Insurance Authority Tightens NFRS 17 Rules on Dividends

July 13th, 2026

Kathmandu — The Nepal Insurance Authority has introduced a new set of regulatory requirements to strengthen the implementation of Nepal Financial Reporting Standard (NFRS) 17, requiring insurers to comply with updated rules governing financial reporting, bonus declarations, annual general meetings, and dividend distributions.

Under the revised framework, insurance companies must continue preparing two separate sets of quarterly financial statements, a practice that began with the fourth quarter of fiscal year 2025/26, in accordance with the Authority’s implementation circular on NFRS 17.

The regulator has also revised the methodology for determining discretionary bonuses payable to participating policyholders. Going forward, insurers will be required to calculate such bonuses under the provisions of the Risk-Based Capital and Solvency Directive, 2025, bringing bonus declarations in line with the country’s risk-based supervisory framework.

The new rules also place tighter restrictions on dividend payments. Insurers will now be permitted to distribute dividends only from the lower of two profit figures: distributable earnings calculated under the Financial Statement Directive, 2023, or those reported under NFRS 17. The measure is intended to prevent companies from declaring dividends based on the more favourable accounting outcome.

The Authority has further clarified that all statutory reserve funds required under the Insurance Act and other regulatory directives must continue to be maintained in accordance with the Financial Statement Directive, 2023, regardless of the accounting treatment adopted under NFRS 17.

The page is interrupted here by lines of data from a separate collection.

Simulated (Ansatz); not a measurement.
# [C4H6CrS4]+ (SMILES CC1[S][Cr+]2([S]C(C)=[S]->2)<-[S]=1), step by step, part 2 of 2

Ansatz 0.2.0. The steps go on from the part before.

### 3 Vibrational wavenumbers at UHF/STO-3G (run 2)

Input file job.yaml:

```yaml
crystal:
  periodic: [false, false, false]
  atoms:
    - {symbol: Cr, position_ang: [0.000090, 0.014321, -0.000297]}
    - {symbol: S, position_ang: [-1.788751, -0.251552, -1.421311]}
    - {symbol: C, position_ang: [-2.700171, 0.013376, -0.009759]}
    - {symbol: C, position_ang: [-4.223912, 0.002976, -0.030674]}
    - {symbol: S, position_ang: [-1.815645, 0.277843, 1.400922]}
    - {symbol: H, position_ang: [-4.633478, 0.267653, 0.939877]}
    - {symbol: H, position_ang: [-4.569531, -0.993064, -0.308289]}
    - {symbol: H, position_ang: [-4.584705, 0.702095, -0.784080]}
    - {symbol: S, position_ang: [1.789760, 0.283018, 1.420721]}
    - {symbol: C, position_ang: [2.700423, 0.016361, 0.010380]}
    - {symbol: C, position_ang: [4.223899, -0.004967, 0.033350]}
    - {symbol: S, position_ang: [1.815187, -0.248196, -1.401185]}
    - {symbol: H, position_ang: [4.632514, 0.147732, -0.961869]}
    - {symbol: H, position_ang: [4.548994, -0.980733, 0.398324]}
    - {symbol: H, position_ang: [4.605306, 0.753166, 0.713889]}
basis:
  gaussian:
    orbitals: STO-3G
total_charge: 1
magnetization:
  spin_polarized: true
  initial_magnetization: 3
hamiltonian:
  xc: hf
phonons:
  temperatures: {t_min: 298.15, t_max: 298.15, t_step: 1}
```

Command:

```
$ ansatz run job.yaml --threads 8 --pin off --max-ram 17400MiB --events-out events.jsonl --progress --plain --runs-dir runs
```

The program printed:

Where retained earnings reported under NFRS 17 exceed the retained earnings calculated under the Financial Statement Directive, 2023, insurers will be required to transfer the excess into a separate regulatory reserve. That reserve must be maintained independently and cannot be used for dividend payments or any other appropriation without the prior approval of the Insurance Authority.

Conversely, if retained earnings under NFRS 17 fall below the balance determined under the Financial Statement Directive, insurers may draw down the regulatory reserve to bridge the difference, provided sufficient funds are available. However, the Authority has made it clear that the reserve cannot be distributed as dividends or used for any other purpose unless expressly authorized by the regulator.